February 24, 2016


February 25, 2016 (055/366)

"A painting requires a little mystery, some vagueness, and some fantasy. 
When you always make your meaning perfectly plain you end up boring people." ~ Edgar Degas 

The same could be said for books. This week, I read The Painted Girls by Cathy Marie Buchanan. Set in Paris during la Belle Epoque, the novel commingles the stories of the real-life model for Degas’s Little Dancer Aged Fourteen and a notorious criminal trial of the same era. I enjoy historical fiction -- novels such as Luncheon of the Boating Party by Susan Vreeland (the story behind Renoir's Le déjeuner des canotiersand The Paris Wife by Paula McLean (recounting the life of Hemingway and his first wife, Hadley, in Paris in the 1920s). Yet this novel seemed go too far -- taking too many liberties, focusing more on the seedy side of the Belle Epoque, and trying to tie too many artistic, literary, and historical events. Perhaps Ms. Buchanan is emulating the naturalism of Zola's L'Assommoir, also featured in the book; or perhaps I just hoped for the softer focus of a Degas painting -- "a little mystery, some vagueness, and some fantasy."

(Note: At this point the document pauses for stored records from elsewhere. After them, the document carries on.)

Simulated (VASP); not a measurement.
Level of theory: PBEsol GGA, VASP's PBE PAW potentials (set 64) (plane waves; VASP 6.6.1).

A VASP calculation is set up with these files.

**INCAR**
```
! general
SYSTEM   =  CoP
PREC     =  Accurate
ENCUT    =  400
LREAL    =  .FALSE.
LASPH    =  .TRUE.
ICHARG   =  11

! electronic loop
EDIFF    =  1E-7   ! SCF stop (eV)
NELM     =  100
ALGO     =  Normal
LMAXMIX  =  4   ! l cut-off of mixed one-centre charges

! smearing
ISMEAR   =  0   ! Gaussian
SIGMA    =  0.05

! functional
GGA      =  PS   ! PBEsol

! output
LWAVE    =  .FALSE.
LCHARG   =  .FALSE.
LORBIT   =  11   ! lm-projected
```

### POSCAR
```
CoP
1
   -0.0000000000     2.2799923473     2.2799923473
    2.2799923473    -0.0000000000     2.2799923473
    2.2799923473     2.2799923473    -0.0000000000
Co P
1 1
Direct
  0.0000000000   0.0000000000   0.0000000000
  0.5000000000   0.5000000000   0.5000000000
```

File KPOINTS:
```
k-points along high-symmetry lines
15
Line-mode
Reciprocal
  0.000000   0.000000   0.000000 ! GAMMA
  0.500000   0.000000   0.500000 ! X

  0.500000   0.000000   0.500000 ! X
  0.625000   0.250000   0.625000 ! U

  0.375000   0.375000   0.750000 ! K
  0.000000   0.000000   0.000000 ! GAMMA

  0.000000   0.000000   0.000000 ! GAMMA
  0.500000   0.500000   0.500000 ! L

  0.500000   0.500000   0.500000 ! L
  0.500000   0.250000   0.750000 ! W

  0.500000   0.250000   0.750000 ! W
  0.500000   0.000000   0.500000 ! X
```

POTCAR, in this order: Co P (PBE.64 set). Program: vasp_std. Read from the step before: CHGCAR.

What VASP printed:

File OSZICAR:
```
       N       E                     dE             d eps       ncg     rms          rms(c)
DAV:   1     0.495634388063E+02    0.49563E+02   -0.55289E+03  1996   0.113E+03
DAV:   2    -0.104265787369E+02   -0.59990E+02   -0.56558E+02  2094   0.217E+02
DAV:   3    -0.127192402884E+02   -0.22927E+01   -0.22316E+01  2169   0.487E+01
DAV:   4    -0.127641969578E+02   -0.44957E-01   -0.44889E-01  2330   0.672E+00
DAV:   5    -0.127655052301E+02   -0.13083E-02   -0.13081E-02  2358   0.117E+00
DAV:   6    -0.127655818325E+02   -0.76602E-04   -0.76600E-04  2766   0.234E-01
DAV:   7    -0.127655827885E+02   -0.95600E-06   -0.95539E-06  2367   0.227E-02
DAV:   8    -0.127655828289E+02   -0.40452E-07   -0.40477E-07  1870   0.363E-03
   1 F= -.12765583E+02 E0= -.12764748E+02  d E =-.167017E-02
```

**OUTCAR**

I would argue that the same could be said about a woman, but OK, I'll confess. Beneath my classic predominantly-black uniform, beats the heart of a "girlie girl." You may recognize the subtle signs -- feminine details, signature jewelry, and bows on my shoes (almost all of them!). Although I'd never wear a pink tutu, I secretly love this pretty, pale shade. Maybe I can channel my inner ballerina with a pair of pale pink ballet flats (with bows, of course!) or maybe I'll just keep projecting my girlie sensibilities on Miss Piper!